The Chinese do not believe officials in Washington when they say the United States is not trying to "contain" China, or that the bombing of its embassy in Belgrade was an accident, or that George W. Bush's rush to build a national missile defense isn't aimed at China.

The Russians don't believe officials in Washington when they say the national missile defense will have no effect whatever on Russia, or that the recruitment by NATO of all of Russia's former Eastern European satellites isn't intended to make the Russians feel nervous.

The Russians and the Chinese, in fact, had very little regard for each other from the days of Mao and Stalin until Washington began telling them all those things that they don't believe. (In fact, Washington's assumption that the two were allied when in fact they despised each other probably lengthened the Cold War considerably.)

The more Washington appears as a strategic threat to these two countries, the less mutual enmity they feel.

Indeed, it's gotten to the point where Russia and China have decided to boost their "strategic partnership" by signing a treaty of friendship and cooperation.

Both countries are being careful to stress that their aim is not to re-create the military alliance they paid lip-service to in the Cold War. They insist this new association is not directed against any country.

Yet officials on both sides acknowledge that they see the relationship as a counterweight to the United States' status as the world's only superpower.
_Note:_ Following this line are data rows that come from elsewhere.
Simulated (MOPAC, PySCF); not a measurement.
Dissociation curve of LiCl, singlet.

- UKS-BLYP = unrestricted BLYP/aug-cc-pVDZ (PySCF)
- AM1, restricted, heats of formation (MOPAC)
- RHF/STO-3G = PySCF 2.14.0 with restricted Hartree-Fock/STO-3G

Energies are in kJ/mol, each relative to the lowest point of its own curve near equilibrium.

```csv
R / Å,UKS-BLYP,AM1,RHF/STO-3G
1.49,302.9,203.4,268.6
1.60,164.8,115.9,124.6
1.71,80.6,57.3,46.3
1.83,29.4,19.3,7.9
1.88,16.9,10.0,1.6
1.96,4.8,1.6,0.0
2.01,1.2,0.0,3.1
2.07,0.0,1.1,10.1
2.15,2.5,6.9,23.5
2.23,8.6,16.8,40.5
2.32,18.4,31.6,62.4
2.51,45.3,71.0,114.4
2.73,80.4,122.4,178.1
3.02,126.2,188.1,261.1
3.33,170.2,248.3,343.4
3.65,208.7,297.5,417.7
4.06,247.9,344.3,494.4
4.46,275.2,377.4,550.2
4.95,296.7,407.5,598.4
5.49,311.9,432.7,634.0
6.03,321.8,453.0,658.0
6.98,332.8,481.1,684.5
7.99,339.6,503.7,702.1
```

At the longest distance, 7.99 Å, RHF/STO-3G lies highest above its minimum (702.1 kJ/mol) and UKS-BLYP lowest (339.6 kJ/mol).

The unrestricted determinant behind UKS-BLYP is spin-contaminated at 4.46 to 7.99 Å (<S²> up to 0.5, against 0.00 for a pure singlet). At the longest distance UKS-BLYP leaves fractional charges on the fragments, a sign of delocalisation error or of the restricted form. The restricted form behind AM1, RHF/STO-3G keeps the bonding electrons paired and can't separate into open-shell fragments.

But Russia now strongly supports the Chinese view that Taiwan must never be allowed to declare independence, and China backs up Russia in its criticism of NATO's eastward expansion.

Both countries oppose Bush's national missile defense and his apparent plan to pull out of the 1972 Anti-Ballistic Missile Treaty.

What should be plain from the behavior of China and Russia is that the current priorities of the Bush administration are certain to push those two countries ever closer. By our thinking, that's a greater long-range danger than anything to be gained by any of the policies — NATO expansion, arming Taiwan, national missile defense — Bush is insisting on.

We don't need China and Russia as enemies. And they needn't be, if we'd exercise a bit more patience and prudence.